In the days before its death, the cow showed no signs of being sick. The tongue and udder looked like they had been cut with precision — not ripped as a predator would do.
"I reached out to everybody I know to try to get an explanation," Meagher County Sheriff Jon Lopp said. "Everybody's got a theory — from insects to UFOs. I've actually read a lot about it. I'm still as confused as I was when I started."
Though this incident was the first time Lopp has seen a cow mutilated in such a strange manner, it's been going on elsewhere for decades.
In England, accounts of mutilated cows, horses and goats date back to the late 19th and early 20th centuries. The first reports in America surfaced in Pennsylvania and Kansas in the 1960s.
Montana's first known similar incident was a Sand Coulee steer in late August 1974. By December 1977, sheriff's deputies had investigated 67 mutilation cases in Cascade, Judith Basin, Chouteau, Teton and Pondera counties.
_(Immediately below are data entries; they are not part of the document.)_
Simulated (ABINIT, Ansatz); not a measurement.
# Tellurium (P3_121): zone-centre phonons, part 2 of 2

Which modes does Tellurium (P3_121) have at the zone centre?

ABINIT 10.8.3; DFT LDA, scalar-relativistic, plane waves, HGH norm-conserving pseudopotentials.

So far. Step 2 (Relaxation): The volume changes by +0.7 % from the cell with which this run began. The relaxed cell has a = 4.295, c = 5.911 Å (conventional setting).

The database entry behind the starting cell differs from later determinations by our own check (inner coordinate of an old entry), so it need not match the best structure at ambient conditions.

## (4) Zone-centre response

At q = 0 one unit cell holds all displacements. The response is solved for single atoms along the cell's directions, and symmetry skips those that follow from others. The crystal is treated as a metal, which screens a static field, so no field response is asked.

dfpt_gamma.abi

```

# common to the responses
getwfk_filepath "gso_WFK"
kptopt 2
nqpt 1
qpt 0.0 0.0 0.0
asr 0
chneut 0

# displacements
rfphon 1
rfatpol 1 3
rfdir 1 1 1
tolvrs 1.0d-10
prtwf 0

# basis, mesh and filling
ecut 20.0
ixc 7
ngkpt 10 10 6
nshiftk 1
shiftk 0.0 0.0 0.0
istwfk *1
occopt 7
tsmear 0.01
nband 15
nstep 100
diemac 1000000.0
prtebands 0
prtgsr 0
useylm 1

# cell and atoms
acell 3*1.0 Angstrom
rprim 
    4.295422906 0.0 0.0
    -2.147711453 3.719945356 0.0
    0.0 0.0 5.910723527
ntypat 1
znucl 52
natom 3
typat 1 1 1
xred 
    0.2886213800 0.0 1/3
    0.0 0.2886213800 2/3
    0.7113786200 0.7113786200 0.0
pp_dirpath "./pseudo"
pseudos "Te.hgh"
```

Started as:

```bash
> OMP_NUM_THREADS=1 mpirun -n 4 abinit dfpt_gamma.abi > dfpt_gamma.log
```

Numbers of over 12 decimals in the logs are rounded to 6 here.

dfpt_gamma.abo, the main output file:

The hallmarks of these incidents are the almost surgically precise removal of reproductive organs, udders, anuses, teats and tongues with very little bleeding. Flesh around the jaw often is removed, exposing the mandible. Sometimes, internal organs are removed with no obvious points of entry.
Lopp found no human or animal tracks around the dead cow, and no signs of a struggle — just like in the other mutilated cow cases. However, the ground was hard when the cow was discovered in late October, and there was no snow on the ground.
After asking around, Lopp learned of another Meagher County rancher who several years ago had three cows die in a similar fashion within a few months of each other.
Over the years, explanations have included the legendary Chupacabra, extraterrestrials, secretive government programs and satanic cults.